Brave new world of teen autonomy: Teen-agers today are influenced by other teen-agers, television, celebrity endorsements, music, gang standards. Not by adults

Globe and Mail, July 13, 1998

It has been said that one can construct the history of a civilization merely by studying its garbage, but I prefer the rummage sale. The one at our local church always provides grist aplenty for the amateur social historian’s mill. Little bits and pieces of dated pop culture line the tables in a sometimes humorous, often instructive array. The Darth Vader shampoo dispensers, Elvis busts and Saturday Night Fever soundtracks seem to say more than even the most historically relevant coffee grounds and banana peels ever could.
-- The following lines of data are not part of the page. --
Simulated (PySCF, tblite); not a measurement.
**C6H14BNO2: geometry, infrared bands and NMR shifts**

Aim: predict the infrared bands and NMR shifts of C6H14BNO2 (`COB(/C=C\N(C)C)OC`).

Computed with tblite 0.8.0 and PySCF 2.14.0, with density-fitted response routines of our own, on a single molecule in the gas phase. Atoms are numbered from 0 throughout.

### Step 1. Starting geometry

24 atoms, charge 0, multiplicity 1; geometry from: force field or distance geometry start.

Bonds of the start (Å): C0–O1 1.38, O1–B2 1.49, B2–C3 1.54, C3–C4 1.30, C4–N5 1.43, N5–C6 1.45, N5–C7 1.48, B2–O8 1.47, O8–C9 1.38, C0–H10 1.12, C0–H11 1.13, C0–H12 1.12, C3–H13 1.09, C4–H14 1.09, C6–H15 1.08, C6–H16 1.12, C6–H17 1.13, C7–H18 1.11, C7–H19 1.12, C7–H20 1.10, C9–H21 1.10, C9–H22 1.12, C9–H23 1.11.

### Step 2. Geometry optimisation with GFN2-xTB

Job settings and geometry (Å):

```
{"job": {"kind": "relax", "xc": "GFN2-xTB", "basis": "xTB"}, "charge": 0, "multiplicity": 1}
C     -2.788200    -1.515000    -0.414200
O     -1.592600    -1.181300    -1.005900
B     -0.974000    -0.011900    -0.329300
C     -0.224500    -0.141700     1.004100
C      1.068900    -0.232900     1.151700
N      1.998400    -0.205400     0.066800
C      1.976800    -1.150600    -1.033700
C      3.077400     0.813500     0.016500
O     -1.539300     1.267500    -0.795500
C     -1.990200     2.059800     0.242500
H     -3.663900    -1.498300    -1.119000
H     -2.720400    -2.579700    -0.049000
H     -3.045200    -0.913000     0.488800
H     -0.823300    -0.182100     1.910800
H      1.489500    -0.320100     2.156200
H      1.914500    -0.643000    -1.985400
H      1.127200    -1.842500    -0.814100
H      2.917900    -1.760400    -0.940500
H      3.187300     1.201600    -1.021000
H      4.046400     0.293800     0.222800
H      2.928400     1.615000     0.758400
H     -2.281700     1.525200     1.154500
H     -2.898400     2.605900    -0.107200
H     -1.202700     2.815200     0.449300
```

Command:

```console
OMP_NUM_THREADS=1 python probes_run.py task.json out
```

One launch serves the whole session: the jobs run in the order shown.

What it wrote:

I found an especially striking relic one year — a grey, hardcover textbook from the 1950s called Into Your Teens, which promised to “go right to the heart of the real problems of real boys and girls as they move along into adolescence.” One cartoon follows two clean-cut teen-agers on the ideal date, providing advice for both parties at each critical juncture. Gallant Young Man: “Don’t rush the girl right out of the house. Stay a few moments and talk in a friendly way with her family.” Gracious Young Woman: “At a movie, you follow the usher and the boy will follow you.”

The most cursory glance reveals that the “real boys and girls” of this book are from a bygone era. Relying on anecdotes and earnest drawings (apparently, everybody was white and middle-class in the fifties), it explains everything from “Which Hairstyle for You?” to “learning to be friendly” to “Hints for Planning Parties.”

When I compare my own adolescence to it, I wonder if I belong to the same species as Ray, Lucy and the other “typical teen-agers” of this book. The anecdotes follow a simple pattern: Misguided youngsters (usually identifiable by their cranky expressions and unkempt clothing) are shown doing the Wrong Thing. Then we see upstanding young citizens, hair perfectly combed and teeth sparkling white, demonstrating the Right Way.

The wrong-minded teen-agers make a number of simple, rather childish mistakes. Ruth is not hospitable to Sarah, a new arrival in the school. Tom becomes convinced that he’s a “sissy,” because he prefers playing the violin to baseball. Nowhere in this book is the Grade 8 crack dealer or the 15-year-old mother. Poverty, abusive parents, anorexia, and physical and mental disabilities are all strangely missing.

I consider myself lucky to have what all the teen-agers in this book have — a stable, comfortable family and a life free from any real danger. But even so, it’s difficult to identify with the flailings of the young people of this book. They seem so very earnest about everything — like docile sheep, in awe of the shepherding skills of adults, eager to be shown the wholesome path toward happiness and fulfillment.

It seems improbable that the teen-agers of only 40 years ago really were so dramatically different from those of today. Perhaps the characters in the book are more ideal adult visions than realistic reflections of the book’s audience. Maybe James Dean influenced a 1950s adolescence as much as Into your Teens.

Be that as it may, adults today would never dare be so all-encompassing in their directions to teen-agers. Into your Teens is intended for use in a classroom, probably in guidance class. My own classes of this type are thoroughly technical, focusing on detailed explanations of acne or the use of a condom. If a textbook or teacher of the nineties tried to prescribe the etiquette of dating or provide instruction on “learning to be friendly,” my classmates and I would respond with apathy or hostility.

That the authors of this book expected a naively pliant audience is clear from a two-page spread recommending specific hairstyles and dress designs for young women of varying body types: No modern adult writer would even try this. Teen-age fashion today is influenced by many things — celebrity endorsements, sports affiliations, gang colours — but definitely not by school textbooks.

Adults simply no longer have the impact on the lifestyles and values of young people that they once did. Teen-agers today are united by the influences of television, music and consumer products aimed at us exclusively. Today’s adolescents are much more likely to identify with someone their own age on the other side of the continent than they are with the adults with whom they interact on a daily basis.

The importance of adults in teen-agers’ lives has plummeted to such a degree that they no longer even try to exercise the pervasive influence which the authors of Into your Teens took for granted. My generation, more than any before, seems to be free to define itself as it pleases. Into your Teens shows just how quickly society reinvents itself, because it and the situation it represented are as alien to me as Saturday Night Fever would be at a rave.

Noel Semple is 17 and lives in Toronto.